4

I'm trying to load a pretty confusing multi-nested JSON into pandas. I'm already using json_normalize but trying to figure out how I'd join 2 similair nested dicts as well as unpack their sub dicts and lists has been stumping me. I have limited understanding of pandas but I'm assuming I can leverage it's performance advantages if I can just get this down.

I have 2 dict's containing war data, one loaded from a JSON API response and one in a database. I'm trying to compare the 2 for new attacks and defenses.

example war

{
  "state": "active",
  "team_size": 20,
  "teams": {
    "id": "12345679",
    "name": "Good Guys",
    "level": 10,
    "attacks": 4,
    "destruction_percentage": 22.6,
    "members": [
      {
        "id": "1",
        "name": "John",
        "level": 12
      },
      {
        "id": "2",
        "name": "Tom",
        "level": 11,
        "attacks": [
          {
            "attackerTag": "2",
            "defenderTag": "4",
            "damage": 64,
            "order": 7
          }
        ]
      }
    ]
  },
  "opponent": {
    "id": "987654321",
    "name": "Bad Guys",
    "level": 17,
    "attacks": 5,
    "damage": 20.95,
    "members": [
      {
        "id": "3",
        "name": "Betty",
        "level": 17,
        "attacks": [
          {
            "attacker_id": "3",
            "defender_id": "1",
            "damage": 70,
            "order": 1
          },
          {
            "attacker_id": "3",
            "defender_id": "7",
            "damage": 100,
            "order": 11
          }
        ],
        "opponentAttacks": 0,
        "some_useless_data": "Want to ignore, this doesn't show in every record"
      },
      {
        "id": "4",
        "name": "Fred",
        "level": 9,
        "attacks": [
          {
            "attacker_id": "4",
            "defender_id": "9",
            "damage": 70,
            "order": 4
          }
        ],
        "opponentAttacks": 0
      }
    ]
  }
}

Now I'm assuming pandas would be my best option as far as performance goes rather than zipping them together and looping through each member and comparing them.
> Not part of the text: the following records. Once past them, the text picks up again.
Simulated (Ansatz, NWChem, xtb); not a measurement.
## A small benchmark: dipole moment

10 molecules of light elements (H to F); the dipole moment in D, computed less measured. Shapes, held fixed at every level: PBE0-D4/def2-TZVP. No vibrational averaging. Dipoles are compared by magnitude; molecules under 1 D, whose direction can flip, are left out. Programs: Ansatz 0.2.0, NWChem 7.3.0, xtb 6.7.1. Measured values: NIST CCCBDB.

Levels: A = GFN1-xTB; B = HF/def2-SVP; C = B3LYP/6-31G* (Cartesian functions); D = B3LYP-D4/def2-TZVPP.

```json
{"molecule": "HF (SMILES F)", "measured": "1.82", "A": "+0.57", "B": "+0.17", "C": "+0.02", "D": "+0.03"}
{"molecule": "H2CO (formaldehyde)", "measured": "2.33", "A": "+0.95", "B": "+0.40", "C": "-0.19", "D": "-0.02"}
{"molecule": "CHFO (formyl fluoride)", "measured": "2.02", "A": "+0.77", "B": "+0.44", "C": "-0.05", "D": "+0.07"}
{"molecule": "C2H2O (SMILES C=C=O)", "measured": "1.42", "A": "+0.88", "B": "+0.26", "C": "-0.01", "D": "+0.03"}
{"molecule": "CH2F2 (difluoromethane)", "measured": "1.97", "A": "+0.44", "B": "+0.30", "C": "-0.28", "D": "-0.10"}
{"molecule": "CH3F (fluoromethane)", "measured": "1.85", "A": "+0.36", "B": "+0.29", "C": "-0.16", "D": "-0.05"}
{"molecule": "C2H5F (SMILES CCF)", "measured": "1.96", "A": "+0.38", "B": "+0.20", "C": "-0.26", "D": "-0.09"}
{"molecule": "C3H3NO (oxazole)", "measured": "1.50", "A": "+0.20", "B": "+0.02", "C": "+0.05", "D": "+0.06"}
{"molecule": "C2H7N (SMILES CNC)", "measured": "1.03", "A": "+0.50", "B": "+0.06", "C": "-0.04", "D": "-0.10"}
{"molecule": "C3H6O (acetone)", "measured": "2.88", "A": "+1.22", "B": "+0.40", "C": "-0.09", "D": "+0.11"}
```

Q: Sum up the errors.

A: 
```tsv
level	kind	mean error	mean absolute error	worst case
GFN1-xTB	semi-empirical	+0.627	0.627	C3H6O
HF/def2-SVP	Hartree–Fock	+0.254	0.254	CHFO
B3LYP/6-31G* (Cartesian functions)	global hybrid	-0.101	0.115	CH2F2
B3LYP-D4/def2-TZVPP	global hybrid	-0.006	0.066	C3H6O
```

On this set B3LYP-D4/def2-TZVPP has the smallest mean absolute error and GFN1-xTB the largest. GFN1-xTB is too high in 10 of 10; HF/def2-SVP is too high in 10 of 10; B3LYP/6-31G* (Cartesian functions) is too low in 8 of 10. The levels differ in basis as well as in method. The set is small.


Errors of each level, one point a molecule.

So my attempt to get a dataframe that flattens nicely and easy to traverse have been difficult to say the least. Optimally I'd assume the following layout. I'm only trying to get both teams into a single df of just all the members. we can omit the state and team_size keys and focus on just getting each member and their respective attacks and team_id's

example df (expected, result):

id   name   level  attacks         member.team_id  ...
1    John   12     NaN             "123456789"
2    Tom    11     [{...}]         "123456789"
3    Betty  17     [{...}, {...}]  "987654321"
4    Fred   9      [{...}]         "987654321"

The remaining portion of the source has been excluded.